Inflation has historically been a major challenge in Sri Lanka, undermining macroeconomic stability and substantially eroding citizens’ disposable income. However, in recent years inflation has been restrained thanks both to global factors and the central bank’s tighter policy.

The Colombo Consumer Price Index (CCPI) reached nearly 30% in the run-up to the 2008 economic crisis, driven by factors such as a rapid increase in the money supply due to the use of the central bank in deficit financing, massive government expenditure on defence due to the climax of the civil war, substantial public spending on infrastructure projects, and import price increases due to a surge in global commodity prices and the weakening rupee.

CBSL monetary tightening, supply-side developments, better labour productivity, more prudent fiscal policy, lower commodity import prices and a more stable exchange rate all contributed to bringing inflation down again in the following years. Annual average inflation fell every year from 2012 to 2015, from 7.6% to just 0.9%, according to the CBSL.

In the first nine months of 2016 inflation remained in the single digits, CBSL data shows. This was despite price pressures from agricultural supply shocks due to adverse weather conditions that pushed up food costs and the impact of government tax adjustments, such as an increase in value-added tax (VAT), and the abolition of certain exemptions to VAT and Nation-building tax, which was introduced before the year 2000 to support the security forces and areas most affected by the war.

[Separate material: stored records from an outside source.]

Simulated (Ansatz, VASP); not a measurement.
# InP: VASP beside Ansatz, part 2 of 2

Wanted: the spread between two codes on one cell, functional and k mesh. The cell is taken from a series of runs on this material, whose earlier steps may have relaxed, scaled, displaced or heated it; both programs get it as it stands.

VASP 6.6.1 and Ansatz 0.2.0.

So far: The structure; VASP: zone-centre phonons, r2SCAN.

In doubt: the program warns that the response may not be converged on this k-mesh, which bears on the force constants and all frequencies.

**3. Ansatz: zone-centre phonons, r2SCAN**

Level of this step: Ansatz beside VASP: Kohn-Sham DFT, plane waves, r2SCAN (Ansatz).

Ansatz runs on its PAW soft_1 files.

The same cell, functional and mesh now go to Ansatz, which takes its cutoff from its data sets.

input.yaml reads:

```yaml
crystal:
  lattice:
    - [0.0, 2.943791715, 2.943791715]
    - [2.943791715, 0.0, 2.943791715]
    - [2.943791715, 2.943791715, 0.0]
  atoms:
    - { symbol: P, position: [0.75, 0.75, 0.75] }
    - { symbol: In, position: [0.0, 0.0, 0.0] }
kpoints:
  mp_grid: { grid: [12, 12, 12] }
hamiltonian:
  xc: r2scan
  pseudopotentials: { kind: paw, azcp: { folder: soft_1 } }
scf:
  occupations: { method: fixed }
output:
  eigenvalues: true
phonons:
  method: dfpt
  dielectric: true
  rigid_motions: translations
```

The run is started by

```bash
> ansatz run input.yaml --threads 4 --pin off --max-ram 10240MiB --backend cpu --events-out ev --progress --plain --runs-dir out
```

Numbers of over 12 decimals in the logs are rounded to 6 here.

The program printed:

Inflation then declined again in the third quarter of 2016, largely due to the normalisation of supply conditions and the suspension of some tax changes. It peaked at 6.4% in June 2016, falling back to 4.7% in September 2016 and 4.1% by the end of December. In 2016 food prices rose by 3.8%, while non-food products increased by 4.4%. The US Federal Reserve’s policy of monetary tightening, in addition to an environment of relatively low global oil and commodity prices, has helped keep a lid on global inflation recently, feeding through to Sri Lanka.

Vigilant Stance

Nonetheless, with underlying and average inflation trending upwards and credit growth fairly high, the central bank moved pre-emptively to tighten its fiscal policy. The current cycle of monetary tightening began in December 2015, when the CBSL announced it would increase the statutory reserve ratio (SRR) by 150 basis points to 7.5% from January 2016, while keeping interest rates on hold. The SRR is a proportion of rupee deposit liabilities that commercial banks are obliged to deposit with the central bank, generally known internationally as a reserve requirement. By increasing it, the central bank is reducing the amount of commercial banks’ deposit pool that they can lend to clients, potentially acting as a drag on lending growth. In the case of the CBSL’s 2015 decision, it was seen as a response to a perception of excess liquidity in the market, with the broad money supply growing at an annual rate of around 17% in October 2015 and the amount of credit extended to the private sector by commercial banks up 26.3% year on year in the same month.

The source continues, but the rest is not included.